Blue Mary, the well-known astronaut, had sent Robot number 1 to Mars finally. Robot number 1 was so smart that he could make one robot per second.

Assume the time Robot number 1 arrived was second 1. At second i, Robot number 1 made a new Robot: Robot number i. (i>=2)

The new robots started work as soon as he was produced successfully. Robot number M only had a rest at second t, where t is a multiple of M. For example, Robot number 3 worked at second 4, 5, 7, 8, ... and had a rest at second 6, 9, ...

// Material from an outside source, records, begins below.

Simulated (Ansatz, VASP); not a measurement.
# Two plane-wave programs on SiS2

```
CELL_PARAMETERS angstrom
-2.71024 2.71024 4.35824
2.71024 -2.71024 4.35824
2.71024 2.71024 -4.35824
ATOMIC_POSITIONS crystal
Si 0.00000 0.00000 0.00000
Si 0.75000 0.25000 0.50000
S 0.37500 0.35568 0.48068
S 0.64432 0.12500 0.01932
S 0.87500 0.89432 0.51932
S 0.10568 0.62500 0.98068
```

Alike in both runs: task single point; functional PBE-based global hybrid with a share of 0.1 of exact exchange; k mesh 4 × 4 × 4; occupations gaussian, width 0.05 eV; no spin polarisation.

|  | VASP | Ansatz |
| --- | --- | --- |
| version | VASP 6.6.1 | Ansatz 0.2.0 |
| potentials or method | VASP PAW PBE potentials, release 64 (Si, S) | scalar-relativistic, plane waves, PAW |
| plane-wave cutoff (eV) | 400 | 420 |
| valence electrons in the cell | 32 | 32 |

When a robot was having a rest, he could send his own informations to the newly produced robot. For example, when Robot number 6 was produced successfully, Robot number 2 and Robot number 3 are having a rest, so Robot number 6 would get information from Robot number 2 and number 3. We call Robot number 2 and number 3 are teachers of Robot number 6.

We call two Robots are independent if each of them wasn't a teacher of the other one and they had no common teachers. Please note that Robot number 1 was independent to any other robots and wasn't a teacher of any other robots, since only Robot number 1 could make robots.

The good number of Robot number M is the number of robots who was produced earlier than number M and independent to number M. Here are some examples:

The good number of Robot number 1 is 0.

The good number of Robot number 2 is 1. Number 1 was that robot.

The good number of Robot number 6 is 2. Number 1 and number 5 were those robots. Number 2 and number 3 were his teachers. Number 4 and him had a common teacher: number 2.

The Robots had 3 kinds of occupations. To Robot number M:

• If M can be written as the multiple of an even number of distinct odd primes, he was a businessman.
• If M can be written as the multiple of an odd number(1 included) of distinct odd primes, he was a hacker.
• All other robots were doctors.

Now Blue Mary was interesting to Robot number M. She wants to know the sum of good numbers of all businessmen, hackers and doctors among Robot number M and his teachers. She comes up with the answer quickly, and so can you.

Blue Mary is so kind that she gives you the prime divisors of M and you can only tell her the answers modudo 10000.

Input

The very first line contains a single integer T, the number of test cases.T blocks follow.

For each block, the first line contains a single integer K.K lines follow, each contains two integers p_i and a_i separated by a single space.

M = p₁^a₁ * p₂^a₂ * p₃^a₃ * ... * p_K^a_K.

You can assume that:

• All p_i are distinct primes and are less than 10,000.
• p₁ < p₂ < p₃ < ... n.
• All a_i are positive and no more than 1,000,000.
• 1 <= k <= 1000.

Output

For each test case, output 3 lines.

The first line contains a single integer denotes to the sum of good numbers of all businessmen among Robot number M and his teachers modudo 10000.

The second line contains a single integer denotes to the sum of good numbers of all hackers among Robot number M and his teachers modudo 10000.

The third line contains a single integer denotes to the sum of good numbers of all doctors among Robot number M and his teachers modudo 10000.

Example

Input:
1
3
2 1
3 2
5 1

Output:
8
6
75

Hints

In the sample input, M=2¹*3²*5¹=90. Robot number 90 has 10 teachers. Among Robot number 90 and his teachers, Robot number 15 is a businessman; number 3 and number 5 are hackers; all others are doctors, their numbers are 2, 6, 9, 10, 18, 30, 45, 90.